We aim at an accuracy of >95%, according to the error rates listed in the original article by Le Cun et al..
The workflows built throughout this blog post are available on the KNIME EXAMPLES Server under 04_Analytics/14_Deep_Learning/14_MNIST-DL4J-Intro04_Analytics/14_Deep_Learning/14_MNIST-DL4J-Intro*. This workflow group consists of:
- The workflow named DL4J-MNIST-LeNet-Digit-Classifier
- The “data” workflow group to contain the downloaded files
- The “metanodes” workflow group which contains the three metanode templates used in the example.
The workflow named DL4J-MNIST-LeNet-Digit-Classifier (Fig. 1) actually consists of 2 workflows: the top one uses a simpler net architecture, while the lower one uses a 5 layer net architecture.
Figure 1. Workflows created during this blog post and available on the KNIME EXAMPLES server under 04_Analytics/14_Deep_Learning/14_MNIST-DL4J-Intro. This workflow actually consists of 2 workflows: the top one using a simpler deep learning architecture; the lower one using a 5 layer deep learning network.
We ran the whole experiment using a KNIME Cloud Analytics Platform running on an Azure NC6 instance. Of course, you can equally run it on an Amazon Cloud p2.xlarge instance or your local machine.

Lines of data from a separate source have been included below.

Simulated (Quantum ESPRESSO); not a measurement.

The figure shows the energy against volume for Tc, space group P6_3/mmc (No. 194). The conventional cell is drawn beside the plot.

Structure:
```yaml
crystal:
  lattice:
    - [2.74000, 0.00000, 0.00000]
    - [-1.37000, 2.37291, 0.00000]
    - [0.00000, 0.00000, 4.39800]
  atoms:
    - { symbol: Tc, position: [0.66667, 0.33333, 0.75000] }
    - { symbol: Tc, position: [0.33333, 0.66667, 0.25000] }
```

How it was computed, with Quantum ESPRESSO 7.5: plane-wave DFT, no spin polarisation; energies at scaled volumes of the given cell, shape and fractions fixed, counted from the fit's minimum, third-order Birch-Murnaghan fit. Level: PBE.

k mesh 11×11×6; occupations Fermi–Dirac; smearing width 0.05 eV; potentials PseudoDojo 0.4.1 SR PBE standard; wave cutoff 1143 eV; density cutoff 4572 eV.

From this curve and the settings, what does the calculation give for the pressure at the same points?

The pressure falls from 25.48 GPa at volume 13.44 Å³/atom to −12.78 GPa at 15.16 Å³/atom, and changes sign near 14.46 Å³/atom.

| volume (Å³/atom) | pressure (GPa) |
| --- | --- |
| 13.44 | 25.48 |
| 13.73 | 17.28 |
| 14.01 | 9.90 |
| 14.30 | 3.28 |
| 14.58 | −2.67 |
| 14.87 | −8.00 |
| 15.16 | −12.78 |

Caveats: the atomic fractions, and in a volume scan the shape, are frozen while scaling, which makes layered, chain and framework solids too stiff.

Beware. This workflow could take around an hour to run, depending on whether you have a fast GPU, and how powerful your machine is!
Importing the image data
Often when working with images, it is possible to read them directly in KNIME Analytics Platform from standard formats like PNG, JPG, TIFF. Unfortunately for us, the MNIST dataset is only available in a non-standard binary format. Luckily, it is straightforward to download the dataset and convert the files to a CSV format that can be easily read into KNIME.
The data import is handled by the ‘Download dataset and convert to CSV’ metanode. Here the data files are downloaded from the LeCunn website, and written to the folder named “data” and contained in the workflow group 14_MNIST-DL4J-Intro that you have downloaded from the EXAMPLES server.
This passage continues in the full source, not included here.